That's the second time I've seen this argument made on HN this week. Why does that make more sense?
If I start typing in my address bar "g" then google.com is the first completion suggestion. If I want to get more specific, I can type "n" and news.google.com becomes the first suggestion. Or "m" and I go to mail.google.com. If we had to write "com." before any of these came up, it would mean a serious loss of productivity for everyone. The current system provides one or two layers of specificity before the TLD, then as many more as you would like (like /item?id=9357898 on the end of this URL, something nobody will every type) - it's ideal for everyday use even if it doesn't fit into some clean sorting method you're imagining or something.

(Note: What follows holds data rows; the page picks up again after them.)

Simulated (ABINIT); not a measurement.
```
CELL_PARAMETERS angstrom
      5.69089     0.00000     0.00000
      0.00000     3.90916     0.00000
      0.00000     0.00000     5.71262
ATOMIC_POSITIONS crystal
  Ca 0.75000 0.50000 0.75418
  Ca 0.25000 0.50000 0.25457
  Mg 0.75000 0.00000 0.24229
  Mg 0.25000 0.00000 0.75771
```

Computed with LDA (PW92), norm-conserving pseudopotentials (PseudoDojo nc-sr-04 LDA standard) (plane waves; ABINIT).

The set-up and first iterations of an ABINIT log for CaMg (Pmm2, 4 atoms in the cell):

Because directory hierarchies go from top to bottom - /dir/subdir/file.ext - or, globally, //hostname/dir/subdir/file.ext, or protocol://hostname/dir/subdir/file.ext etc.
That the hostname part's components, as presented to users, goes from bottom-to-top in DNS when the rest goes from top-to-bottom is an accident of history, but one it's too late to change (in DNS). Not everything made that mistake however - Usenet didn't.
As for what you're typing in your 'awesome bar', when you start typing, your autocorrect is ranking your visited history: there's no reason it has to start at the beginning, especially when the beginning isn't the root, but there's also no reason that doesn't make sense.
In fact, drifting back to topic: GOOGLE. is in fact a TLD now. If DNS were the 'right' way round, you'd be going to //google.news - wouldn't that make more semantic sense?
Of course, in practice, we're stuck with DNS the way it is because .com is now firmly in the public consciousness. But it could easily have been different, and if I were designing something new, I'd pick the Usenet way round.
Autocomplete could work the other way around, with "n" finding `∗.news` and `g.news` finding `∗g.news`, after all that `news.google.com` actually starts with `http://`.
If I start typing in my address bar "g" then google.com is the first completion suggestion. If I want to get more specific, I can type "n" and news.google.com becomes the first suggestion. Or "m" and I go to mail.google.com. If we had to write "com." before any of these came up, it would mean a serious loss of productivity for everyone. The current system provides one or two layers of specificity before the TLD, then as many more as you would like (like /item?id=9357898 on the end of this URL, something nobody will every type) - it's ideal for everyday use even if it doesn't fit into some clean sorting method you're imagining or something.